Nigella Courgette Cake
Recipe by Flora Woods of London’s “Books for Cooks”, made famous by Nigella Lawson as “Flora’s Famous Courgette Cake”. This courgette and lime cake is a soft, gently spiced layer cake where grated courgette keeps everything tender and moist, a bit like a carrot cake but brighter. Finished with sharp lime curd and a creamy lime icing, it’s the kind of cake that belongs on the table for long summer afternoons in the garden.
Nigella courgette and lime cake recipe (perfect for summer courgettes)
This Nigella-inspired courgette cake recipe is a brilliant way to use a glut of summer courgettes. Think light courgette and lime sponge, a layer of homemade lime curd and a thick swirl of cream-cheese icing. If you love lemon or courgette cakes, this version might become your go-to for birthdays, picnics and teatime in the garden.
The method
If you love lemon or courgette cakes (the kind you might bake from a Mary Berry recipe), this Nigella-style courgette and lime cake gives you the same zesty, moist crumb with a garden twist.
Step 1 – Heat the oven and prep the raisins
Preheat the oven to 180°C (160°C fan). If you’re using raisins, put them in a small bowl and cover with warm water to plump them up while you make the batter.

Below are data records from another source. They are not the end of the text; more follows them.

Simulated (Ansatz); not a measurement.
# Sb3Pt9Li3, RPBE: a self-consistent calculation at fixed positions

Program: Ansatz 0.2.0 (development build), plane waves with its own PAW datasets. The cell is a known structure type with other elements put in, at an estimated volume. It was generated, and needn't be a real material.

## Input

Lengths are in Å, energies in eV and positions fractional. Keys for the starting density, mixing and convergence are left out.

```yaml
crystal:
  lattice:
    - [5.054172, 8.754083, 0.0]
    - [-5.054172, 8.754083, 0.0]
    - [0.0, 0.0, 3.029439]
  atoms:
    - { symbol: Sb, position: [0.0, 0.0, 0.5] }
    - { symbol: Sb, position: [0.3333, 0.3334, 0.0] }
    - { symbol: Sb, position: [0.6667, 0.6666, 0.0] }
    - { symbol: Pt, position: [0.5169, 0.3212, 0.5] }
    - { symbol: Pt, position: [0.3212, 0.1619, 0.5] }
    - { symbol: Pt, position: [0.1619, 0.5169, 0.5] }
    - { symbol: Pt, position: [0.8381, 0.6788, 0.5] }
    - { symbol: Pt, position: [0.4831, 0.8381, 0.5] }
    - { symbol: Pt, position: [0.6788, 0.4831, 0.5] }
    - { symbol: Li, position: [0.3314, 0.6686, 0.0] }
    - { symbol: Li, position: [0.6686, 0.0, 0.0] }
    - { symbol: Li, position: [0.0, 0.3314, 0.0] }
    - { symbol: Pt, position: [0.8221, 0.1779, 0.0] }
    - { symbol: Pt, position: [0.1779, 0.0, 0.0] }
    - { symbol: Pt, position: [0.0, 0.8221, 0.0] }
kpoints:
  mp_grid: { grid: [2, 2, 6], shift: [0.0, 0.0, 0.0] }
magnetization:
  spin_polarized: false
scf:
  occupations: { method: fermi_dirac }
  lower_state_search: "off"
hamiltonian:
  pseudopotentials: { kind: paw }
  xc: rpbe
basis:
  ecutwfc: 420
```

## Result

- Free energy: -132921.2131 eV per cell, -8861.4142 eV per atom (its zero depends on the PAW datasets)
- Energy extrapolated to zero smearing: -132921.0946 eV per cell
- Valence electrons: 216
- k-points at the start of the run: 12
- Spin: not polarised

Step 2 – Grate and drain the courgettes
Wipe the courgettes and grate them with the skins on, using the coarse side of a box grater. You want visible strands, not a fine mush. Tip the grated courgette into a sieve over the sink and leave to drain off any excess liquid.
Step 3 – Make the cake batter
In a large bowl, whisk together the eggs, oil and sugar until creamy and slightly thickened. Sieve in the self-raising flour, bicarbonate of soda and baking powder, then fold until combined. Gently stir in the drained courgette and well-drained raisins.
Step 4 – Bake the sponges
Divide the mixture evenly between the prepared tins. Smooth the tops and bake for about 30 minutes, until golden brown and springy to the touch. Leave the cakes in their tins on a rack for 5 minutes, then turn out and cool completely before filling and icing.
Step 5 – Make the lime curd
If you’d rather not make curd, you can absolutely use a good shop-bought lime or lemon curd and freshen it with extra lime juice.
To make it from scratch, melt the butter in a heavy-based saucepan over a low heat. Add the eggs, sugar, lime juice and zest, then whisk gently until the mixture thickens into a smooth custard. Take your time and keep the heat low so it doesn’t scramble. Once thickened, remove from the heat and leave to cool completely before using. Store any extra in a jar in the fridge.
Step 6 – Make the lime cream-cheese icing
In a clean bowl, beat the cream cheese until smooth. Sieve in the icing sugar and beat again until thick and glossy. Add lime juice to taste – you want a balance of tangy and sweet. If the icing feels very soft, chill it in the fridge to firm up before spreading.
Step 7 – Assemble the cake
Place one sponge on a serving plate. Spread a generous layer of completely cooled lime curd over the top. Sit the second sponge on top, then spoon over the cream-cheese icing and spread it in soft swirls. Finish with chopped pistachios or a scatter of edible flowers. Chill briefly to set the icing if needed, then slice and serve.
You will need
Ingredients for the cake
Serves 8.
- 250g courgette, grated
- 60g raisins, soaked
- 2 large eggs
- 125ml vegetable oil
- 150g caster sugar
- 225g self-raising flour
- ½ tsp baking powder
- ½ tsp bicarbonate of soda
- 2 x 21cm sandwich tins, greased and lined
Ingredients for the lime curd
- 75g butter
- 3 large eggs
- 75g caster sugar
- 125ml lime juice
- Zest of 1 lime
Ingredients for the icing
- 100g icing sugar
- 250g cream cheese
- Juice of 1 lime
- Handful of pistachios (or edible flowers) to decorate
Serving ideas
This courgette and lime cake is best served slightly chilled so the icing holds, but not straight from the fridge. It keeps well for a couple of days in an airtight container. Serve with tea in the garden, or turn it into a summer dessert with extra berries and a spoon of crème fraîche on the side.
Grow your own courgettes
Part of the joy of this recipe is using courgettes you’ve grown yourself. Courgette plants are generous, fast-growing and perfect for beginners.
- Sow courgette seeds indoors in spring, then plant out after the last frost.
- Grow in large pots or a sunny bed with rich, well-watered soil.
- Pick courgettes when they’re small and glossy for the best flavour – any extras can go straight into cake.